Spectrogram generator using GANs
I started this project as part of my Bachelor Thesis: "Generator of graphic representations of phonic signals using GAN neural networks" and develop it for learning purpose. Goal of this project is to take advantage of CNN in generating new synthetic audio clips. To achieve this, dataset clips and generated clips are spectrograms or mel spectrograms. Project could potentially be used to in audio data augumentation process, to generate sounds used in games/movies/simulations.
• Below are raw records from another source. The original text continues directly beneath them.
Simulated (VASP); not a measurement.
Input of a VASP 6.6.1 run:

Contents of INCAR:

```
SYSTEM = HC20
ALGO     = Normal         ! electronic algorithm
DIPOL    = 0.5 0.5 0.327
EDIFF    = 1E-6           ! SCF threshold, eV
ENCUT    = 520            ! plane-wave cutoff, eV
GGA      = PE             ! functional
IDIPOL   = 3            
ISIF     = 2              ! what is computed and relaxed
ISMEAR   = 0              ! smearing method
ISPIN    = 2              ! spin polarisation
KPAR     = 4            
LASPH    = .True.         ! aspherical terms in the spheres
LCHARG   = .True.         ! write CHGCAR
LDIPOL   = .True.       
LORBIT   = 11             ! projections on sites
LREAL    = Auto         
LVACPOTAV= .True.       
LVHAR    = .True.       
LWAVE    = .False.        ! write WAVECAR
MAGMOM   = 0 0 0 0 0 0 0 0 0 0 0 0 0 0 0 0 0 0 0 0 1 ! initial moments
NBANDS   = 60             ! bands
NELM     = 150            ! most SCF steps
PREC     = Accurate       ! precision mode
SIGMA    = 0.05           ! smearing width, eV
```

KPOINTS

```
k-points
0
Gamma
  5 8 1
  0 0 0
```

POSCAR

Model is based on https://www.tensorflow.org/tutorials/generative/dcgan. List of major changes made after experiments to improve results:
-add noise to discriminator
-normalize input to value from 0 to 1
-changed activation function from tanh to sigmoid
Mozilla commonvoice - huamn speech with noise: https://commonvoice.mozilla.org/en
Recording of drums: https://www.hexawe.net/mess/200.Drum.Machines/
Speak Like a Dog dataset: https://drive.google.com/drive/folders/1TmG1yjc0_RLUX7U0ZJGLPVWkAwiSkSWY
(WIP) Part of female recording from vctk corpus: https://datashare.ed.ac.uk/handle/10283/3443
Steps taken to prepare tensor containing spectrograms from audio clips:
- Trim silnce with threshold equal to 15dB
- Split audio clips into 2s chunks
- Create spectrogram/mel-spectrogram using python.librosa (set parameters to get desired size of spectrogram)
- Save all spectrograms to tf.tensor
- Normalize values to 0-1 (done in model code)
To track loss function tensorboard was added. Althought loss fucntion is less useful in GANs than in other architectures, it helps to identify convergence failure(not finding an equilibrium between the discriminator and the generator - one of them dominates the other)
To analyze quality of generated audio, function converting mel/spectrograms to audio was implemented using librosa.